What are the differences between apt clean/remove/purge etc. commands? - linux

I am quite new to Linux and Apt package manager. I try to build my first docker image (write my first Dockerfile) based on other Dockerfiles written by co-workers for other projects. I came across these commands and however I tried to google them separately one-by-one, as a Linux newbie I still don't really understand what are the differences between them or which one should I use or should I use them all together?
This is a piece from the Dockerfile:
RUN rm -rf /var/lib/apt/lists/*; \
apt-get purge -y --auto-remove; \
apt-get autoremove; \
apt-get clean;
Could you please explain briefly what is the difference?

The differences between the command you metioned are described as follows. Hope these can help you a little.
apt remove
remove is identical to install except that packages are removed instead of installed.

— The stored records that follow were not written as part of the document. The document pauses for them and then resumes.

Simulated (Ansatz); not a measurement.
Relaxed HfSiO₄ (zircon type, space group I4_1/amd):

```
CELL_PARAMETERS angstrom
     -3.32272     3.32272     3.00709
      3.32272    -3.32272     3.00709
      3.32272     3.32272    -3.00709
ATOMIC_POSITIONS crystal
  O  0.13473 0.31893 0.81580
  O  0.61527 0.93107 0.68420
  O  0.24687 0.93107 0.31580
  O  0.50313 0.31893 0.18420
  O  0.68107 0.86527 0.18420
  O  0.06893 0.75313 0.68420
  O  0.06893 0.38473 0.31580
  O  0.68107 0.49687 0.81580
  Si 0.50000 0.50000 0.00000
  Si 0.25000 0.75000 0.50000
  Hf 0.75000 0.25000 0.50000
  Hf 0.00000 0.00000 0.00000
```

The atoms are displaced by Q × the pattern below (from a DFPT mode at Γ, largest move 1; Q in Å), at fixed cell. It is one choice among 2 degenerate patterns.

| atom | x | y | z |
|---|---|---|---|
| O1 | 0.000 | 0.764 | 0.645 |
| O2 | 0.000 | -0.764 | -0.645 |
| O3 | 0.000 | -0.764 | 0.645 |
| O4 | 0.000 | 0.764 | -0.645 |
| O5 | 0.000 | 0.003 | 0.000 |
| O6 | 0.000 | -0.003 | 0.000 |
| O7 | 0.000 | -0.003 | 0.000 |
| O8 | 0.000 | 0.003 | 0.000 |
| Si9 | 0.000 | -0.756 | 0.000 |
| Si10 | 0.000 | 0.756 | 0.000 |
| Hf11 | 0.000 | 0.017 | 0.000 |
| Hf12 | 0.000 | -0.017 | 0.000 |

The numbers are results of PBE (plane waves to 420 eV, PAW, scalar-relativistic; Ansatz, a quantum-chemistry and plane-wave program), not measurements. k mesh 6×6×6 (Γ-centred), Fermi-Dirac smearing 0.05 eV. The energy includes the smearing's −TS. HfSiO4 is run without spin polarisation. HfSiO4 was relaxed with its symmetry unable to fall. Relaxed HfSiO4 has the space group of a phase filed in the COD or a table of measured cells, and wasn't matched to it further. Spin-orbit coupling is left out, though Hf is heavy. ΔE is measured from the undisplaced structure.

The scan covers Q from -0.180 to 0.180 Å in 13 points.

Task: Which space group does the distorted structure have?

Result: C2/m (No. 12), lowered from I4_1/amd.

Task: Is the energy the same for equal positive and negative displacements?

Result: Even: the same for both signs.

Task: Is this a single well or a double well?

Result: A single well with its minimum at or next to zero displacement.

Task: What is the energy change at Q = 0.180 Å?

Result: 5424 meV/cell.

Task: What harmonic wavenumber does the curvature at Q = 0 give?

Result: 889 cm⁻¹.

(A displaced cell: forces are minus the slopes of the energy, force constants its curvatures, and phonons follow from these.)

It will remove the binaries, but leave configuration files, data files, and dependencies installed with it on installation time untouched.
apt purge
purge is identical to remove except that packages are removed and purged (any configuration files are deleted too).
It will remove about everything regarding the package, but not the dependencies installed with it on installation, which is particularly useful when you want to “start all over” with an application because you messed up the configuration.
However, purge won’t touch configuration or data files inside the user’s home folder (e.g. /home/User/hiddenFolders). There is no easy way to get those removed as well.
Note that other tools like aptitude will only remember dependency information for packages that it has installed.
apt autoremove
autoremove is used to remove packages that were automatically installed to satisfy dependencies for other packages and are now no longer needed.
In other words, it will only goes through the catalog and remove any left over packages that were not directly installed and that are not required by packages that are installed. Say that you install apache, it will install a lot of libraries. If you remove apache, all these libraries will be left behind until you run autoremove.
The only thing you should watch for, is if you started using one of the dependencies say “Python” but never actually installed it yourself; then it will be removed.
apt clean
clean clears out the local repository of retrieved package files. It removes everything but the lock file from /var/cache/apt/archives/ and /var/cache/apt/archieves/partial/.
apt autoclean
Like clean, autoclean clears out the local repository of retrieved package files. The difference is that it only removes package files that can no longer be downloaded, and are largely useless. This allows a cache to be maintained over a long period without it going out of control.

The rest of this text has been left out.